I’m promiscuous when it comes to reading. I’ll read any format I can get my hands on. Do I prefer the soft, supple pages of a physical book? Sure. I’ll even go Large Print if that’s the only copy available. I like big text, I won’t lie to you. The tender glow and smooth edges of a kindle do it for me too. I’ll even read on my phone (I love my phone, especially when the case is off). I’ve even been known to allow an audiobook narrator to caress my ears with his or her experienced voice.
It’s a great time to be a reader. Paper, digital, and audio formats are all at our disposal. They each have benefits and drawbacks.
Paper
Peak book is the physical book and I’ll hear no arguments to the contrary. The combination of enticing title and attractive cover art immediately ignites my imagination with possibility. The cover broadcasts a tone or mood and is the first thing the book says to me.
Picking up the book and flipping through the pages give my other senses a chance to participate. The thickness and weight give a sensation of the time that will be spent reading. Books have a unique smell. The sound and feel of skin on paper as a single page turns is gratifying. The entire experience is a reminder that this object and I exist - we take up physical space, we have weight, and beyond our physical characteristics there is something more complex going on inside and that complexity can be discovered and known.
Progress in a physical book is one thin page at a time that aggregates and can be seen by the bookmark making its journey from one side to the other.

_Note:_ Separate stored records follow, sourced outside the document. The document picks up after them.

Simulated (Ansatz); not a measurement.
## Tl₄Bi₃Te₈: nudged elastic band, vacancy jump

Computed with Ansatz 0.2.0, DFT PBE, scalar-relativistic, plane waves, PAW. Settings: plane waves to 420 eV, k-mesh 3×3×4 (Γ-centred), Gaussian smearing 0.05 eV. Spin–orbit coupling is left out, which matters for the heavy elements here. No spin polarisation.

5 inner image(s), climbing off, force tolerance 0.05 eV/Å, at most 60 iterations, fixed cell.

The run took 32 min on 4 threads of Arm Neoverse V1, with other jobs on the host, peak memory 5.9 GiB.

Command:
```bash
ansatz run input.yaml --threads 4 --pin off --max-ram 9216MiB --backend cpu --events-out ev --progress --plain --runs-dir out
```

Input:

What are the drawbacks? If I get a hard cover edition from the library, it has a thin plastic cover that protects and secures the dust jacket. Protected reading, like other protected things, is still fun but not everything it could be.
Digital
I love my kindle. If I highlight a passage from a kindle book, whether I own it or it’s a library loan, that highlight will sync with Goodreads for me to reference later. It’s a size and weight that is just right for reading while walking. The screen is easy on the eyes for reading in full sunlight or in the dark. It can tell me how much time is left in the book or chapter.
Drawbacks: It’s a sterile, hard, flat, plastic nothing burger that has none of the appeal of a paper book other than the words themselves.
Audio
Audiobooks are great. They tell you how to pronounce places and names, like Her-my-oh-knee rather than Her-me-own. The narrator’s performance can be additive and infused with more than what my brain can come up with. I can listen on the go and make progress on a book during my commute or while exercising. I can carry multiple audiobooks in my pocket. I can carry multiple library catalogs in my pocket. Yes that’s right, I juggle multiple libraries at once. Don’t tell them.
Bless the library for still carrying Audio CDs, which are usually available and can bridge the gap of waiting for a hold. For example, I can get the Audio CD of Kristin Hannah’s The Women right now and get started while I wait in line.
Drawbacks: This isn’t exactly a drawback but listening to Lonesome Dove and then reading it were two different experiences. I cherish them both, but now I can’t help wonder if I’m missing anything if I only do the audiobook. For me, listening is like a road trip while reading is like a hike and I worry that I’m driving past landmarks that need to be observed more closely. Or not even a landmark but a small clump of wildflowers growing out of the rocks. It’s harder to highlight, share, and consider individual sentences or paragraphs. Right now I’m reading Demon Copperhead and there are sentences that deserve rumination. This FOMO I like to call FOMOOABS (Fear Of Missing Out On A Beautiful Sentence) has caused me to set aside the Demon Copperhead audiobook in favor of print.
How about you - what’s your favorite format? I’d love to hear.
Thanks for reading,
Kyle
I prefer physical books all the time but sometimes I would pick audiobooks over paper for novels that are older than the 21st century. With digital, I don't absorb the text as much as when I read it on paper. Sometimes I try though.